At this stage almost all of your business invoices and personal bills are arriving in digital form. Many companies are now charging for printing paper copies of bills, which probably go straight into the recycling after review. It is probable that your customers have insisted on paperless invoices to reduce their carbon footprint, increase their data privacy. Paper is dying out – but it is still an environmental crisis.
How big is the problem
ORS Group in the UK suggests things are bad. In traditional “papered” offices “The average office worker uses 10,000 sheets of copy paper each year. That’s 20 reams of paper (500 sheets per ream) or 4 boxes of paper in total with an estimated cost of £10 per box.” Of this amount, ORS reckons that 68% is wasted. This sounds like an unbelievable figure, but it is verified by other sources such as The Guardian at 1.5k sheets per month in 2008, and StatisticBrain‘s 2017 data points to a similar 10k/yr consumption figure. There are, of course, other paper streams that may make it into a typical business – the aforementioned invoices, also direct marketing, newspapers, packing slips, community flyers, payslips, contracts, delivery notes, bill of material and manuals… the list goes on.
The true cost of paper
The direct cost of copy paper may be about £10/employee/year but the additional costs are multiples of this. Along with the environmental damage caused by unnecessary paper use, there are also ancillary costs e.g. storage requires secure cabinets and space, destruction requires shredders or professional services (e.g. for bound manuals, etc). Also the cost of printing often surpasses the cost of the actual paper. The cost of lost hours to people waiting for prints, fiddling with printers, appropriately filing paperwork, etc is difficult to measure, but likely to add to the net cost of printing to businesses.
What items can go paperless?
Some items need to be printed and retained. However, most items are printed by businesses for perceived convenience, rather than actual necessity. Take for example packing slips on deliveries – it can be helpful for the recipient to have a paper copy attached to a package – but the same cross check could be performed via a PDF on a laptop or iPad. Equally, it can be handy for accounts to receive a copy of an invoice on paper to file, but it may not be legally required. Items such as payslips, contracts and manuals may actually make more sense to store and deliver digitally (for security, versioning, backup and access reasons).

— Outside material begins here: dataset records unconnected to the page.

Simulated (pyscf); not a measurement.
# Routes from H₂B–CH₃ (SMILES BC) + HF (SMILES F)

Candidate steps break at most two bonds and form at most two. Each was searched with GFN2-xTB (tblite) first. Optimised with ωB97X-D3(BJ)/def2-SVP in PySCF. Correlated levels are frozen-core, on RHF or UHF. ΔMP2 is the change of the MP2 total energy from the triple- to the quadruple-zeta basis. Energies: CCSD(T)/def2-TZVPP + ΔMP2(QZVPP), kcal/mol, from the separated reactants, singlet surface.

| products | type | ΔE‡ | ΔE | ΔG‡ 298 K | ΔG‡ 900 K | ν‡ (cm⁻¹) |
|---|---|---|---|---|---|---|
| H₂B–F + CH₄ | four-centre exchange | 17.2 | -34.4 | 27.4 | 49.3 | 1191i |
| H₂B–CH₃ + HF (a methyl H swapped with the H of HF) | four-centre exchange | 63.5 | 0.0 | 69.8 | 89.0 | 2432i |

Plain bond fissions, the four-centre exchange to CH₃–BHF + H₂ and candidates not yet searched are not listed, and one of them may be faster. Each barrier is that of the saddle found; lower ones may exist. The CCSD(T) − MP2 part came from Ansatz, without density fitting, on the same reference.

In general some good tips to follow for the printing of materials, and requesting printed records:
- Is it legally required to be kept in paper form?
- Is it likely to be only viewed offline / away from a digital device?
- Is it something people will need to view every day? (e.g. a safety notice!)
- Is it something that is likely to be more secure in paper form than if digitally stored?
… so if it doesn’t make sense to print, observe those little notices on the end of paper conscious email users!